Object Position Tracking

Model by Modzy

This model can geodetically track objects in any video containing standard compliant geodetic metadata. This model uses a Siamese region proposal network (Siamese-RPN) which was trained end-to-end on large datasets to be able to track objects in any domain. The model accepts MPEG and MP4 video files packaged according to the MISB ST 0601 standard and outputs the latitude and longitude coordinates of the tracked object in each frame of the video by creating both a JSON formatted set of tracks as well as a zip archive formatted ESRI shapefile.

This model can be used to track moving objects such as people, vehicles in consecutive images or video frames.

  • Description

    Product Description


    57% Average Accuracy – The average of the accuracies of various classes. Further information here.

    35% Expected Average Overlap (EAO) – An estimator of the average overlap a tracker is expected to attain on a large collection of short-term sequences with the same visual properties as the given dataset. Further information here.

    97% Average Robustness – Measures how robustly the model tracks a specific object on average over a sequence of consecutive frames. Further information here.

    The model was tested on datasets for the Visual Object Tracking (VOT) challenges: VOT2015, VOT2016, and VOT2017, each containing 60 videos and OTB2015 with 100 videos. The model reached the average accuracy of 0.57, robustness of 0.97, and EAO of 0.35 on these datasets where, EAO stands for expected average overlap and is measure which takes into account both accuracy and robustness over the frames. Siamese-RPN is able to conduct tracking at 160 frames per second.


    This model was trained to work with two different types of feature extractors: AlexNet and ResNet. The feature extractor then is followed by a Siamese region proposal network which performs object tracking. Region Proposal Network (RPN) was first proposed in the design of Faster R-CNN for object detection models. RPN is capable of extracting precise proposal regions by analyzing the foreground-background features and performing bounding box regression. A Siamese network is a network with two branches which implicitly encodes the original patches to another space and then fuses them with a specific tensor to produce a single output. This architecture is usually used for comparing two sets of features produced by two network branches in a common embedded space for contrastive tasks. This model was implemented in PyTorch.

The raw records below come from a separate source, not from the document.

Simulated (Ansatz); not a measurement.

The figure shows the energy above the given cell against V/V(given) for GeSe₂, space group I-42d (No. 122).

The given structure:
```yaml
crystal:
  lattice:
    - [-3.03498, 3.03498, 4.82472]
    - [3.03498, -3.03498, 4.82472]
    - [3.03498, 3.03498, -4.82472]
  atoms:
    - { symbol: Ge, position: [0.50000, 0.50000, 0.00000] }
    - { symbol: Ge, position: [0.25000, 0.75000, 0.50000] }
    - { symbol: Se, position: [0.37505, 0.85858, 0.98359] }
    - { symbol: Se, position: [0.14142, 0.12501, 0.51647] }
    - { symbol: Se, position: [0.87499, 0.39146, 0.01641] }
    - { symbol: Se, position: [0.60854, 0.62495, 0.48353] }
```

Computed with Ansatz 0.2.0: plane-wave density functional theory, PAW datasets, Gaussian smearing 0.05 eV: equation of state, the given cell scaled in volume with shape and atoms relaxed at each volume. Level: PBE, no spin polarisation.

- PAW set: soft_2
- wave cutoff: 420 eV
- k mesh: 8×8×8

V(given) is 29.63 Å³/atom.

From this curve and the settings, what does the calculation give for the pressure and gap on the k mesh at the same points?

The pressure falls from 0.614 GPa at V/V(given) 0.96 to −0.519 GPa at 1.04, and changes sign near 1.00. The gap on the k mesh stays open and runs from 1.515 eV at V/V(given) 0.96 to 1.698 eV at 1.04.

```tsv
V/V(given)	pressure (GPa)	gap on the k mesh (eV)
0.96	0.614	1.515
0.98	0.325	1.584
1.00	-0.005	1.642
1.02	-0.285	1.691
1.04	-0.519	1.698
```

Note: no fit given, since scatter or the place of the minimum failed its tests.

    This model was trained on the Youtube-BB dataset for 50 epochs using stochastic gradient descent with a learning rate which decreased during the training in log space from 0.01 to 0.000001. Youtube-BB dataset includes 100,000 videos annotated once in every 30 frames.


    The model was tested on the VOT2015, VOT2016 and VOT2017 datasets each containing 60 videos and OTB2015 with 100 videos.


    The input(s) to this model must adhere to the following specifications:

    Filename Maximum Size Accepted Format(s)
    config.json 1M .json
    input 1G .mp4, .mpg


    This model will output the following:

    Filename Maximum Size Format
    results.json 2M .json